With energy bills rising and worries about general inflation and debt, the last thing consumers may want to hear is that new regulations could mean a …
With energy bills rising and worries about general inflation and debt, the last thing consumers may want to hear is that new regulations could mean a hike in water bills.
However, it has been estimated that a rule change set to be introduced in October this year could do exactly that.
At that point, legal responsibility for the upkeep of the ten million private drains outside British homes will pass from individuals to the water companies.
This will mean they have to spend to maintain and repair such sewers and the Department for Environment, Food and Rural Affairs (Defra) has estimated this significant and new obligation” could cost as much as £4.2 million to accomplish over the next ten years.
Calculated per household, this would add £162 a year to the typical bill, something that may place further pressure on those struggling with debt.
This may hit consumers hard, although the hike is by no means certain.
Defra has said the cost is unlikely to be large, claiming the real figure should be no more than £14 a year extra.
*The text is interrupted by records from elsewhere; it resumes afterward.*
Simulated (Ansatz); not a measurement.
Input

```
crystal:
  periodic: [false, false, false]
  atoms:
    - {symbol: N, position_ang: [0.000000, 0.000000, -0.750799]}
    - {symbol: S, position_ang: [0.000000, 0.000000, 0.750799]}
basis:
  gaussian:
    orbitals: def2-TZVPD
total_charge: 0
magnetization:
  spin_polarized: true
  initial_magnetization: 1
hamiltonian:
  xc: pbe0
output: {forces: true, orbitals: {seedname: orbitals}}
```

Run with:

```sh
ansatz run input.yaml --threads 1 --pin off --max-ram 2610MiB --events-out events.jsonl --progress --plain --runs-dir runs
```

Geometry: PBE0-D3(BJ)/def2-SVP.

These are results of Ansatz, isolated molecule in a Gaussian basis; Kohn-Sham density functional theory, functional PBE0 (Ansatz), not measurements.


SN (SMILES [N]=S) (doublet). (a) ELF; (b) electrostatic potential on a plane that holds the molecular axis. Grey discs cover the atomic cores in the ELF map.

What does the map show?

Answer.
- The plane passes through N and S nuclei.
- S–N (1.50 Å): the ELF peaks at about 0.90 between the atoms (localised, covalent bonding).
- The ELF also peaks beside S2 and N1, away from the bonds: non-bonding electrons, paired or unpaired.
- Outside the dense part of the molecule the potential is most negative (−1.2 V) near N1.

And water and sewerage industry regulator Ofwat has warned firms that if they want to charge customers a lot of money for such work, they will need to provide “robust evidence” of the need to carry out such work on a large scale.
More pressure on consumer wallets may be too much for those who have already cut back as much as they can in a time of austerity.
Founder of moneymagpie.com Jasmine Birtles recently stated people she had spoken to who have been trimming household budgets told here they “can’t cut any more” off these.